The thing about econ is it's closely connected to political philosophy, and politics causes all sorts of partisan issues. Witness the furore over Piketty's work over recent years.

So why do I say it's necessary and evil?

Well it's necessary because it's often the only way for someone outside of academia to get an overview of a topic. Without these kinds of work we'd be lost rifling through various journal papers, not knowing which ones are considered important and which ones not.

It's evil because that editorial power is seductive. To sell books, that author needs to make a forceful point. To do that, you can't just leave the evidence at "inconclusive", even though that might be sensible. Why write a book at all if it says "we don't know"? So we get selection bias in what books are written.

A friend of mine writes pop-econ books, and from a very libertarian point of view. Something about it seems like a just-so story. The inherent noisiness of economic evidence is lost, all the graphs are cherry picked to support his view. And yet you'd have to dig quite a lot to find specific things to complain about.

I studied economics myself, and on a lot of things I thought the stack of papers had good arguments one way and the other. My tutor, a famous Marxist, was also quite good at giving the free market side of evidence, so it's not like he was all one-sided.

My main concern is that people who haven't had a bit of exposure to economics at university think that it's like picking up A Brief History of Time. Basically true, but for laymen (wonder what a real physicist would think, heh). In actuality a lot of it is opinion, disguised as science. (In fact I tend to view a lot of economics like that; Opinions well defended by some sort of evidence.)

2 comments

> Why write a book at all if it says "we don't know"?
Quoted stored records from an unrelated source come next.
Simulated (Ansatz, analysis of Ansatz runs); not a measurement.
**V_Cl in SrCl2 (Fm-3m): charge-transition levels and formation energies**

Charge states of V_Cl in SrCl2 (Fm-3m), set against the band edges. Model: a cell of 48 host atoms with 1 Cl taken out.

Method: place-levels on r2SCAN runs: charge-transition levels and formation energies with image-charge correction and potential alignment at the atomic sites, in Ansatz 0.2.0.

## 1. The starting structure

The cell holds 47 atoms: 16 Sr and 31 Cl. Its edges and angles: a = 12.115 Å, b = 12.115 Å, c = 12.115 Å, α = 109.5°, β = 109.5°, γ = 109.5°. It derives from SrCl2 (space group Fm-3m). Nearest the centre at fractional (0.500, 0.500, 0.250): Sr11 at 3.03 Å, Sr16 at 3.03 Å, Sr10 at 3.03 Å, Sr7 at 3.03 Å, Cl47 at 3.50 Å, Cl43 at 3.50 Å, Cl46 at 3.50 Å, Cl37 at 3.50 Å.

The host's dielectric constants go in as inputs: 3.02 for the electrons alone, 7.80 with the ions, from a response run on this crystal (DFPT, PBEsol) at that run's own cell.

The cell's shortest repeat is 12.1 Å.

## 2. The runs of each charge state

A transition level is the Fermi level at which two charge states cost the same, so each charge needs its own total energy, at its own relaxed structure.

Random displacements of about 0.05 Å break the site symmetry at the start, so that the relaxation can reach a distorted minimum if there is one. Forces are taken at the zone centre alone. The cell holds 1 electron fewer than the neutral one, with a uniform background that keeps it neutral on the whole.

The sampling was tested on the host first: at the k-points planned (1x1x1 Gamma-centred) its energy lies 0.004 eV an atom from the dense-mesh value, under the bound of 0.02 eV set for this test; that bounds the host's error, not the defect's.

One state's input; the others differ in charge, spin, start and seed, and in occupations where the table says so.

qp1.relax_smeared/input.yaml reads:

Related to this, someone commented on the /r/AskHistorians discussions linked by the article [1]:

> What I like about history is that it teaches you humility. Even if you spend years researching a small topic, there will be so much that you don't and never will know. Political science is the opposite with lots of helicopter opinioning. New crisis in Mali? Here I come with my insta-factoids and world explanations

The fact is that around these parts of the world (Eastern Europe - The Balkans) people have started wars and a lot more people have died as a result of those wars, only because one hundred years ago some historian just couldn’t say “we just don’t know” after dedicating all of his career to a specific topic (like “who was the first one between populations A, B and C to have occupied this land?”). In the meantime historians have smarten up a little, it’s not all black and white, there are a lot of “maybes”, of “we need more data to answer that question” or even “this question will probably never be answered in a satisfactory matter”.

Meanwhile, I’m pretty sure people are dying at this very moment because, like you said, some political scientist or economist just couldn’t say “we don’t know” or even “it’s complicated”.

[1] https://www.reddit.com/r/AskHistorians/comments/16zhk7/as_a_...

That's not history vs political science, that's academic research va public policymaking.
“Public policymaking” treats a lot of the present political science and economic discourse as, well, established and tested science, hence all the troubles I mentioned. The same thing used to happen to history, there were a lot of past political decisions taken only because an historian had written a good book or two about a specific subject, but fortunately for historians that train has passed. That partially happened thanks to people like Popper writing about the “Poverty of historicism” and about how we shouldn’t treat history like a “hard science” and especially how we shouldn’t take important policy decisiond based on what history says or doesn’t say, I feel that economics and public political science also need their Popper moment.
"Something about it seems like a just-so story. The inherent noisiness of economic evidence is lost, all the graphs are cherry picked to support his view. And yet you'd have to dig quite a lot to find specific things to complain about."

Perhaps your friend could do a really popular debunking book called 'Stop trying to manage noise' and make a fortune? I'm actually a bit serious, so many people do not understand the idea of sampling error and associated noise in data.

You mean like Huff's "How To Lie With Statistics"?

https://en.wikipedia.org/wiki/How_to_Lie_with_Statistics

Yeah that's a classic. But it takes a lot of effort to pick apart those kinds of things. Some of the logic is very subtle and gets lost if you're also in a partisan debate.